By the time Babel comes around there are 2 distinct groups, those who “call upon the name of God” (there is a play with the name seth), and those people of “reknown” – people making a name for themselves. These people have come so far they make their own Ziggurat – we have records of such things from other ancient stories and they are always a pathway to heaven… a man made one. To make it worse, the people of babel dont have any natural resources to use, so rather than God supplied stone and wood, they use kiln fired bricks made with bitumen. They have so completely abandoned God they believe they can build their own resources and make their own way to heaven.
Likewise in Laodicea. The people of Laodicea are not “lukewarm” because they only kind of believe in God, in fact, they have abandoned God. They were known for their fine clothes made of wool from black sheep, and also for a special poultice which was used to treat eye ailments. The city was destroyed by an earthquake, and rebuilt by the wealth of its inhabitants. This city was known for its self sufficiency. The story is told that they had no natural water supply, so they built an aqueduct system. By the time the water got to the city it was lukewarm. Look at the text:
Rev 3:14 “To the angel of the church in Laodicea write: The Amen, the faithful and true Witness, the Beginning of the creation of God, says this:
Rev 3:15 ‘I know your deeds, that you are neither cold nor hot; I wish that you were cold or hot.
Rev 3:16 ‘So because you are lukewarm, and neither hot nor cold, I will spit you out of My mouth.

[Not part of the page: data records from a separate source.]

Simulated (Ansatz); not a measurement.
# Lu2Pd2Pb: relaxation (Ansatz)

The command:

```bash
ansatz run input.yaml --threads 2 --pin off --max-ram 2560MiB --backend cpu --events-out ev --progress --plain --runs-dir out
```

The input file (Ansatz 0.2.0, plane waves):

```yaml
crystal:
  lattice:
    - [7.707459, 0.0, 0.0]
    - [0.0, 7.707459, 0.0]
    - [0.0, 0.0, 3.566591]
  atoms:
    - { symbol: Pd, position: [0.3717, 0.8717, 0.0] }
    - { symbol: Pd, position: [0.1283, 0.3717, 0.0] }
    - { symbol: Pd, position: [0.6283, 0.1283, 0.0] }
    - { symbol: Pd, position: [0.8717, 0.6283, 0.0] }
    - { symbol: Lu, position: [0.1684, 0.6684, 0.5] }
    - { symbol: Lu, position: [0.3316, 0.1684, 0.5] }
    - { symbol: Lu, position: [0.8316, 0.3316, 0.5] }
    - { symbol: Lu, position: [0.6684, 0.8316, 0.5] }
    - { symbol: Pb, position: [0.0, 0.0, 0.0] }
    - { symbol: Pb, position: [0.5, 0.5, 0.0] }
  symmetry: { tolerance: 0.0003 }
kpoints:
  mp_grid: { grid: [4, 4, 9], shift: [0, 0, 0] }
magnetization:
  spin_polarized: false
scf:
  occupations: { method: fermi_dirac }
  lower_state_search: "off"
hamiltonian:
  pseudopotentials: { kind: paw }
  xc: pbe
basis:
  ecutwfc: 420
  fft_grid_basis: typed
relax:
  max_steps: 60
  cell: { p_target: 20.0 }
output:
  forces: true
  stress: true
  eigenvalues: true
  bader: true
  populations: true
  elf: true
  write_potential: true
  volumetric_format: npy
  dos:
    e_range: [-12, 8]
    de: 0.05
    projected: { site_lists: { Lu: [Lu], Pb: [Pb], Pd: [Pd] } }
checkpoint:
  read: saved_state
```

Rev 3:17 ‘Because you say, “I am rich, and have become wealthy, and have need of nothing,” and you do not know that you are wretched and miserable and poor and blind and naked,
Rev 3:18 I advise you to buy from Me gold refined by fire so that you may become rich, and white garments so that you may clothe yourself, and that the shame of your nakedness will not be revealed; and eye salve to anoint your eyes so that you may see.
Rev 3:19 ‘Those whom I love, I reprove and discipline; therefore be zealous and repent.
Rev 3:20 ‘Behold, I stand at the door and knock; if anyone hears My voice and opens the door, I will come in to him and will dine with him, and he with Me.
Rev 3:21 ‘He who overcomes, I will grant to him to sit down with Me on My throne, as I also overcame and sat down with My Father on His throne.
Clearly, Laodicea is being told that if they continue to rely on their own wealth, skills, knowledge, etc, they will not find their way into heaven. One gets to heaven by being reliant on God. Eden, the first heaven, is a place where God provided for his people, where they lived as God’s governors. All too often we (I) rely on our own skills/wisdom/knowledge/money/etc. But the faithful, recognise that there comes a point where this is futile, and place their trust in God.